One of the things I love about cooking is the ability to improvise and change things to make something your own. I love looking in my fridge and seeing it nearly empty, hearing the whining all around me that there is nothing to eat and then being able to make something really good out of what is there. I don't really love the emptiness or the whining but I love the creative process it inspires! Sometimes - the ingredients I have are so different that I end up with a completely new and often delicious recipe.

I have heard so many people complain that you can't eat well on a tight budget. I have found that I may not be able to eat as well as I like but, we still eat pretty good. I also hear complaints that they just aren't creative... I've never really been the creative type either - but, I have learned that building creativity is like building muscle - you have to use it! And I have learned some tricks. My favourite is swapping out.

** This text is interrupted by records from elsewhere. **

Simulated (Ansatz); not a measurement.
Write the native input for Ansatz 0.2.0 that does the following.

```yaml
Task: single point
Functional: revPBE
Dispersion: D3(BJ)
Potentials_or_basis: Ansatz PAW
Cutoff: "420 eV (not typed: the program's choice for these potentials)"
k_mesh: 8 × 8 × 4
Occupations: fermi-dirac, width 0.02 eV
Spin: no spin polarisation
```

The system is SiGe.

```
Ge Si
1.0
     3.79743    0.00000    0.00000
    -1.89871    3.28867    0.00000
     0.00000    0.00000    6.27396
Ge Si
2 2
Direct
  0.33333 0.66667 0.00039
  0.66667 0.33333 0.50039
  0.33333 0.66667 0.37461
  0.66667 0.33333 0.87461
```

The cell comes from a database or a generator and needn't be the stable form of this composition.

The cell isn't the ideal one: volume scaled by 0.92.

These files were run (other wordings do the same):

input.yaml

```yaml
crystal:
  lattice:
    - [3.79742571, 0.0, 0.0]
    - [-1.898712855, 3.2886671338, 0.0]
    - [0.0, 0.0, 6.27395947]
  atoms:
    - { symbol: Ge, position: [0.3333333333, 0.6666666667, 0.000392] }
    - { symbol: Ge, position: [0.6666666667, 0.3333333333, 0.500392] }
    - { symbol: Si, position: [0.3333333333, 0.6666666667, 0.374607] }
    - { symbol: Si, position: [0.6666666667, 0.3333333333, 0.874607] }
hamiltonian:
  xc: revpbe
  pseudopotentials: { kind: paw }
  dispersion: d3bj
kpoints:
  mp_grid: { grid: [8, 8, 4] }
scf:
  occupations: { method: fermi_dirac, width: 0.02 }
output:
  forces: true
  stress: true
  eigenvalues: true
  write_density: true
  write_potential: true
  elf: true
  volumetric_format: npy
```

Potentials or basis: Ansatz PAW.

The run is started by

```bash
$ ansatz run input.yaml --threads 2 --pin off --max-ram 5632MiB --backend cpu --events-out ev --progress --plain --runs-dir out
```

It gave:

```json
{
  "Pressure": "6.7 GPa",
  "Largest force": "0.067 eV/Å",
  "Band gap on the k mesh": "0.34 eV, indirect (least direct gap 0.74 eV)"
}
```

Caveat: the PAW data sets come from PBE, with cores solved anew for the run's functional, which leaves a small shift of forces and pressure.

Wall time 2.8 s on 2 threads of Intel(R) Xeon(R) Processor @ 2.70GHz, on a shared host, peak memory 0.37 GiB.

(Now that I think about this - I think I learned this from my mom. She is famous for her: "You think it's chilli but it's not". My mom really doesn't like anything spicy so she would make chilli - minus the chillies. Now, I don't think anyone would mistake it for real chilli - but, she liked it and that is really what's important).

For example: I made the pioneer woman's beef and bean burritos (from "Food From My Frontier"). I love the pioneer woman - her recipes (when I follow them) always turn out exactly the way they look in her books or on her blog.

But anyway - I wanted to make burritos. I did not have any tortillas. My spices were left behind on my move and I haven't replaced most of them yet and so I did not have cumin, oregano or chili powder. I did not have cans of mexican tomato sauce or enchilada sauce, I did not have refried beans. Basically, I did not have over half of the ingredients and the really important ones no less. I had ground beef, an onion, salt and cheddar cheese. My husband thought they couldn't be made...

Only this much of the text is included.